It's too easy to argue with so much intensity about this object and not really think much about it. Or rather be open to thinking about it without a knee-jerk "political" response or "defensive" response. I think I mean defensive there in both ways.
For some reason I've begun to think that really, everyone, EVERYONE, feels that a gun is an error of the human imagination. Many things are "mistakes" of imagination. This was the teaching of the myth of Pandora's box, and really, I think the core of the story of Adam & Eve in the garden--expulsion for knowledge "too soon". Human minds touch the ineffable--it's there within our neural networks--the ALL and the Abyss ("Nothing" is not quite the right word here as we don't really know how to think about it)--and in this way we can imagine everything. In this way we are susceptible to self-destruction in the manner of Icarus. In our very foundational mythologies we are given the whole truth. We have no capacity for wisdom on the whole. Wisdom is slow and comes with age probably only truly comes with death.

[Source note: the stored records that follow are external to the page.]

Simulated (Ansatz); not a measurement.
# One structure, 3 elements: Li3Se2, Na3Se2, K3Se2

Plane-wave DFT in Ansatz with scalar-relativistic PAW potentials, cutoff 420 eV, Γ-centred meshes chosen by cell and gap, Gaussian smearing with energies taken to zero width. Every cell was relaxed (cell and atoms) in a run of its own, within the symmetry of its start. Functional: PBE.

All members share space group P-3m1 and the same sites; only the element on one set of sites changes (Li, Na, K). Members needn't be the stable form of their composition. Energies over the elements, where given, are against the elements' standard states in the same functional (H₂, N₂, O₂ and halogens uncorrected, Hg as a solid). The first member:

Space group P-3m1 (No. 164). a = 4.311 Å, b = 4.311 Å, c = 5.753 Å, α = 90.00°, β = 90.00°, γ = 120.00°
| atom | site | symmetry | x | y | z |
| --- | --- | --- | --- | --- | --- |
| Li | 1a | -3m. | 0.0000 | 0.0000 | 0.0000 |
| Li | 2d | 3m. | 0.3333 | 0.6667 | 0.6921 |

We imagine and we create without wisdom. Wisdom is knowing the ALL and the Abyss lives in everything we do and touch. Without the understanding that is wisdom, that is knowing finality, of death as the just and proper conclusion to this living, we bring out of ourselves only the Abyss. We carry it into our lives through fear of death.
A gun is abysmal.
I want to clarify a bit. The abysmal [correction! is NOT] "bad"--it IS. A gun, hell probably everything we do that attempts to define us against our surroundings, is a response to the void. And pulling the trigger confirms the fear of it and inability to confront it in ourselves with the wisdom of the ALL (which I might argue is simply acceptance of what is "given" in nature).